SMPdesign/criteria.tex - pub/scm/linux/kernel/git/paulmck/perfbook - Git at Google

 % SMPdesign/criteria.tex
 % SPDX-License-Identifier: CC-BY-SA-3.0

 \section{Design Criteria}
 \label{sec:SMPdesign:Design Criteria}

 One way to obtain the best performance and scalability is to simply
 hack away until you converge on the best possible parallel program.
 Unfortunately, if your program is other than microscopically tiny,
 the space of possible parallel programs is so huge
 that convergence is not guaranteed in the lifetime of the universe.
 Besides, what exactly is the ``best possible parallel program''?
 After all, Section~\ref{sec:intro:Parallel Programming Goals}
 called out no fewer than three parallel-programming goals of
 performance, productivity, and generality,
 and the best possible performance will likely come at a cost in
 terms of productivity and generality.
 We clearly need to be able to make higher-level choices at design
 time in order to arrive at an acceptably good parallel program
 before that program becomes obsolete.

 However, more detailed design criteria are required to
 actually produce a real-world design, a task taken up in this section.
 This being the real world, these criteria often conflict to a
 greater or lesser degree, requiring that the designer carefully
 balance the resulting tradeoffs.

 As such, these criteria may be thought of as the ``forces''
 acting on the design, with particularly good tradeoffs between
 these forces being called ``design patterns''~\cite{Alexander79,GOF95}.

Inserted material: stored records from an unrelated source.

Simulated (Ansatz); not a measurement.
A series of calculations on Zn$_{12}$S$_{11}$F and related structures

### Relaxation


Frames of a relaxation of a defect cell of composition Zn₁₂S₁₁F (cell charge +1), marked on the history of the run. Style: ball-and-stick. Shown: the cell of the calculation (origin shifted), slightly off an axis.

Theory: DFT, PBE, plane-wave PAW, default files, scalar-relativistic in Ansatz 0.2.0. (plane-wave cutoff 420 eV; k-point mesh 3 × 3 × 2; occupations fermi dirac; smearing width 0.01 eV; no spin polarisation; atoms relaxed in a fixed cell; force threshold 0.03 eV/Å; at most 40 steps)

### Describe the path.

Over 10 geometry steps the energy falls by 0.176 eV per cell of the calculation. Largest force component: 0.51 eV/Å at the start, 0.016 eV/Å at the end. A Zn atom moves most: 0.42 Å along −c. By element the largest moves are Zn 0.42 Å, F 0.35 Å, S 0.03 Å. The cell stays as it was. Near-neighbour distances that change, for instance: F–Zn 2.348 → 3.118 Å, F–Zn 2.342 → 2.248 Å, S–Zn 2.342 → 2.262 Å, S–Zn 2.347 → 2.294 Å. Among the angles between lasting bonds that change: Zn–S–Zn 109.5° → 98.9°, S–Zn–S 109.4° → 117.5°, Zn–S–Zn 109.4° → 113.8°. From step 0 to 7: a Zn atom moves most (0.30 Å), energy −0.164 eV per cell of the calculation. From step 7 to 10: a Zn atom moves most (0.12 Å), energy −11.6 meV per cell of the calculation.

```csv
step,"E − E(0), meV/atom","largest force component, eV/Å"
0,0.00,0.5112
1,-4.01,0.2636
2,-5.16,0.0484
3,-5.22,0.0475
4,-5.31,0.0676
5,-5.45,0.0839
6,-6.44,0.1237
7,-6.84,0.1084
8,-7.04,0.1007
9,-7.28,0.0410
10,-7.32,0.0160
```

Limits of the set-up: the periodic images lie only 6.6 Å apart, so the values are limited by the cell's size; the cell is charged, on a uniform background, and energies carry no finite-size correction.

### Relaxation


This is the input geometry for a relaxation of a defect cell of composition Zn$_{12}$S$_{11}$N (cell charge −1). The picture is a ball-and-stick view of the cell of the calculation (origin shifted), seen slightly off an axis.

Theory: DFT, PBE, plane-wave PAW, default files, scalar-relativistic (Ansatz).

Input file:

 The design criteria for attaining the three parallel-programming goals
 are speedup,
 contention, overhead, read-to-write ratio, and complexity:
 \begin{description}
 \item[Speedup:]  As noted in
 	Section~\ref{sec:intro:Parallel Programming Goals},
 	increased performance is the major reason
 	to go to all of the time and trouble
 	required to parallelize it.
 	Speedup is defined to be the ratio of the time required
 	to run a sequential version of the program to the time
 	required to run a parallel version.
 \item[Contention:]  If more CPUs are applied to a parallel
 	program than can be kept busy by that program,
 	the excess CPUs are prevented from doing
 	useful work by contention.
 	This may be lock contention, memory contention, or a host
 	of other performance killers.
 \item[Work-to-Synchronization Ratio:]  A uniprocessor,
 	single\-/threaded, non-preemptible, and non\-/interruptible\footnote{
 		Either by masking interrupts or by being oblivious to them.}
 	version of a given parallel
 	program would not need any synchronization primitives.
 	Therefore, any time consumed by these primitives
 	(including communication cache misses as well as
 	message latency, locking primitives, atomic instructions,
 	and memory barriers)
 	is overhead that does not contribute directly to the useful
 	work that the program is intended to accomplish.
 	Note that the important measure is the
 	relationship between the synchronization overhead
 	and the overhead of the code in the critical section, with larger
 	critical sections able to tolerate greater synchronization overhead.
 	The work-to-synchronization ratio is related to
 	the notion of synchronization efficiency.  % @@@ reference.
 \item[Read-to-Write Ratio:]  A data structure that is
 	rarely updated may often be replicated rather than partitioned,
 	and furthermore may be protected with asymmetric
 	synchronization primitives that reduce readers' synchronization
 	overhead at the expense of that of writers, thereby
 	reducing overall synchronization overhead.
 	Corresponding optimizations are possible for frequently
 	updated data structures, as discussed in
 	Chapter~\ref{chp:Counting}.
 \item[Complexity:]  A parallel program is more complex than
 	an equivalent sequential program because the parallel
 	program has a much larger state space than does the
 	sequential program, although these larger state spaces
 	can in some cases be easily understood given sufficient
 	regularity and structure.
 	A parallel programmer must
 	consider synchronization primitives, messaging, locking design,
 	critical-section identification,
 	and deadlock in the context of this larger state space.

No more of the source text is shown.